[flud-devel] storage overhead estimates and measurements

Alen Peacock alenlpeacock at gmail.com
Mon Mar 6 19:47:23 PST 2006


I'm posting these notes, taken in December, regarding overhead for storage.
This is a bit of a doozy for the initial post to the dev mailing list, but I
wanted to get this archived in a reasonable place:

--------------------------------------------------------------
Dec 4, 2005
Overhead = coding overhead + dht metadata overhead + master file overhead /
file

coding overhead = k+m/k * (original file size + pad)
dht metadata overhead = file metadata size * replication
file metadata size currently = 4581 bytes
master file overhead per file currently = 71 bytes

So, for the famous nrpy.pdf file, whose original size is 323038 bytes, we
get
file + pad = 323200
coding overhead = 20+20/20 * 323200 = 646400
dht metadata overhead = 4581 + 5 = 22905

so total consumed flud storage for this file = 646400 + 22905 + 71 =
669376, for a total storage consumption of 2.07 times the orginal file
(not bad!).

For smaller files the picture gets less rosy.
For a simple python script of 23 bytes, we get
file + pad = 240
coding overhead = 2 * 240 = 480

so total consumed flud storage for this file = 480 + 22905 + 67 =
23452, 1019.65 times the original file.  This is very bad.  Very very
bad.

So, if we want to stop the pain at, oh, say 3x consumption, we have to
do something else with files smaller than some size.  For 3x, a rough
estimate of that size is (rough because we'll ignore pad):

3x = 2x + 22905 + 71
3x = 2x + 22976
x = 22976

(with padding, this original file size gets us at 3.01x experimentally).

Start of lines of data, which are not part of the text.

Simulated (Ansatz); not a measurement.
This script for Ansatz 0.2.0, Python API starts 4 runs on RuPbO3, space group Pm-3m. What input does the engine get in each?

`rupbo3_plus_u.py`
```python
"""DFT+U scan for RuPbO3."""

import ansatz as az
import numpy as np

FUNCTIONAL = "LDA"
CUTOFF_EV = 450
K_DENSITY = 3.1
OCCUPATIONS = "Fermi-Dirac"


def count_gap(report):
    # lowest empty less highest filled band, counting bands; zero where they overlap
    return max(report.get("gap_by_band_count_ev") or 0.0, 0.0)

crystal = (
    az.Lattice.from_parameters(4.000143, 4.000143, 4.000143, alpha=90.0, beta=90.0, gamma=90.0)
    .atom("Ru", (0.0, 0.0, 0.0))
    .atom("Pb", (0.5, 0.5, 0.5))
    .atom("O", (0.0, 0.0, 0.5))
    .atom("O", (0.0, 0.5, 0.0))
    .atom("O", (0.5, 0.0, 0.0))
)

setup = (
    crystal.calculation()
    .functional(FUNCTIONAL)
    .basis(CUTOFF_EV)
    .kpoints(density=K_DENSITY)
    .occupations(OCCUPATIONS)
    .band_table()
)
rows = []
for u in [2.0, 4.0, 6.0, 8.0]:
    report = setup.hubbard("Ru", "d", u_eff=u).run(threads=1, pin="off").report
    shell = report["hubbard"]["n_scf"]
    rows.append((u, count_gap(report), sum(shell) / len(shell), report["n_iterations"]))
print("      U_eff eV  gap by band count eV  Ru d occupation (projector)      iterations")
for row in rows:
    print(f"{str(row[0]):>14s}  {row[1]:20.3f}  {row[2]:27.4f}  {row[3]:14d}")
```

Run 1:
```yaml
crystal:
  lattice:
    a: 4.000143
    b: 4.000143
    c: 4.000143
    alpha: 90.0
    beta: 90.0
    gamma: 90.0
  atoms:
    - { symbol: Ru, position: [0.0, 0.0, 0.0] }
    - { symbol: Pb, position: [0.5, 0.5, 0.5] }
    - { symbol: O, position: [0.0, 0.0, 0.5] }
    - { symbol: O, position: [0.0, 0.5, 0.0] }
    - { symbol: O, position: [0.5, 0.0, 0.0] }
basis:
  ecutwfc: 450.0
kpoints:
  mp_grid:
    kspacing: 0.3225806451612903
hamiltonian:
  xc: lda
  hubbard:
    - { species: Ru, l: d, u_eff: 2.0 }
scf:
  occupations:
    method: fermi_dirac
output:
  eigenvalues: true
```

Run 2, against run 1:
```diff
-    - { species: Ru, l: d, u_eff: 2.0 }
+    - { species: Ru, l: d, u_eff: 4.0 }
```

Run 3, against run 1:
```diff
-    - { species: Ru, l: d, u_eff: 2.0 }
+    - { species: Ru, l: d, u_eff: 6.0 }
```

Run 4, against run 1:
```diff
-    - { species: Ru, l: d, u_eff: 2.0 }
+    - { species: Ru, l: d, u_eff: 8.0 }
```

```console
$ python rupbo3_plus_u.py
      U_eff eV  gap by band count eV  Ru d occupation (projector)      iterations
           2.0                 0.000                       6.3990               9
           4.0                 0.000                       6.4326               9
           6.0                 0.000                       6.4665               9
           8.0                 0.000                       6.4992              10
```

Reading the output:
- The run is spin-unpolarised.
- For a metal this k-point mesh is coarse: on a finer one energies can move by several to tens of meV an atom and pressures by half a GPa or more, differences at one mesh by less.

Which means that if we want to preserve the characteristic of 'no file
consumes more than 3x its original size,' we have to do something
special for files smaller than 23K.

Ideas:
 - Aggregate all files < 23K in a single directory, and treat as one file.
 - Don't code files < 23K.  Store X replicas instead.  In order for
this to have the same type of recoverability guarantee as larger
files, X would need to be more than 3, but certainly not more than k+m
(40), which is a huge improvement over 1000x.  Except that such a
scheme would require about the same amount of metadata, so we'd still
be at around 1000x.

--------------------------------------------------------------
Dec 4, 2005
> Ideas:
>   - Aggregate all files < 23K in a single directory, and treat as one
file.
>   - Don't code files < 23K.  Store X replicas instead.  In order for
> this to have the same type of recoverability guarantee as larger
> files, X would need to be more than 3, but certainly not more than k+m
> (40), which is a huge improvement over 1000x.  Except that such a
> scheme would require about the same amount of metadata, so we'd still
> be at around 1000x.

  - Use the same X hosts for replication of all small files.  This
way, only one part of the metadata needs to be large, and anytime a
small file is stored/retrieved, the same list of X hosts can be shared
(since the host list makes up the majority of the 23K dht metadata
overhead).  Each file would still need around 550 bytes of
file-specific metadata (path, ownership. timestamps, encryption key,
etc), but the rest of the 23K would be amortized over all small files.

--------------------------------------------------------------
Dec 5, 2005
 > > Ideas:
> >   - Aggregate all files < 23K in a single directory, and treat as one
file.

  After doing a preliminary study on my own home directory, this
option is out -- of all the dirs/subdirs in ~alen, the majority don't
have > 23K bytes even when all the small files in that directory are
combined together.  So this only helps in a fraction of the cases.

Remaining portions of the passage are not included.